The Bombay High Court on Thursday sought to know from the central government as to why there was no state regulation on the electronic media and asked media channels to follow its previous order of maintaining restraint while reporting on the Sushant Singh Rajput case.
The court also directed that the Enforcement Directorate (ED) and Narcotics Control Bureau (NCB) be made parties to the public interest litigations (PILs), including one filed by eight former senior police officers of Maharashtra, seeking restraining orders against “media trial” in the case. The court was told that the news relating to the investigation in the case was being leaked to the media by the investigating agencies.
A division bench of Chief Justice Dipankar Datta and Justice G S Kulkarni directed the Centre to indicate extent of state control exercised in respect of telecasting news having serious ramifications & other ancillary matters which might come up while deciding PILs.
The Union Information and Broadcasting Ministry submitted that the question of media trial in the case was referred to News Broadcasters Association (NBA) for probe and that the government also has an inter-ministerial committee to review decisions of NBA after the complaint is dealt by the association itself.
Senior counsel Milind Sathe argued that despite the court’s order that appealed restraint by the news channels, some media outlets were becoming more vociferous and conducting ‘vilification’ campaigns against Mumbai Police and produced transcripts of certain TV news items in support of his claims. He said that the Supreme Court had not passed any adverse comments against the Mumbai Police and the HC should take cognizance and make the channels respond to the plea.

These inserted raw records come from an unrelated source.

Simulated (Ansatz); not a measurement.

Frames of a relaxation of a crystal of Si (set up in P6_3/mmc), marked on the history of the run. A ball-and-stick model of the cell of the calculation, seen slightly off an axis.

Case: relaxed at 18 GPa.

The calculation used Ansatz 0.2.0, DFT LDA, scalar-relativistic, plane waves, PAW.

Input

To this, CJ Datta said, “The Supreme Court order about Mumbai Police will prevail. What is so objectionable here? Why should you consider what the news anchor is saying and how can we stop that?” Stating this, the court said that NBA decide the complaints first.
Senior advocate Devadatt Kamat concurred with Sathe’s submissions and while agreeing to the CBI’s submissions that they were not leaking any information to the media, Kamat said ED and NCB be made parties to ascertain whether the information was being leaked through them.
The News Broadcasting Standards Authority (NBSA) through advocate Nisha Bhambhani, an independent body, submitted it had received complaints from viewers about misreporting in the death case by some news channels. She said that authority was looking into the complaints and would put on record the action taken by it, which the court allowed.
The bench said, “Pendency of these pleas shall not preclude the NBSA to consider complaints that have been received by it and to take appropriate action thereon in accordance with law. The resultant decision of the NBSA may be incorporated in the affidavit to be filed.”
After advocate Asim Sarode sought directions to authorities to put regulatory mechanism on functioning of media, CJ Datta said, “We are surprised to find there is no state control over electronic media. This body (News Broadcasting Standards Authority) has no teeth at all is our prima facie view.”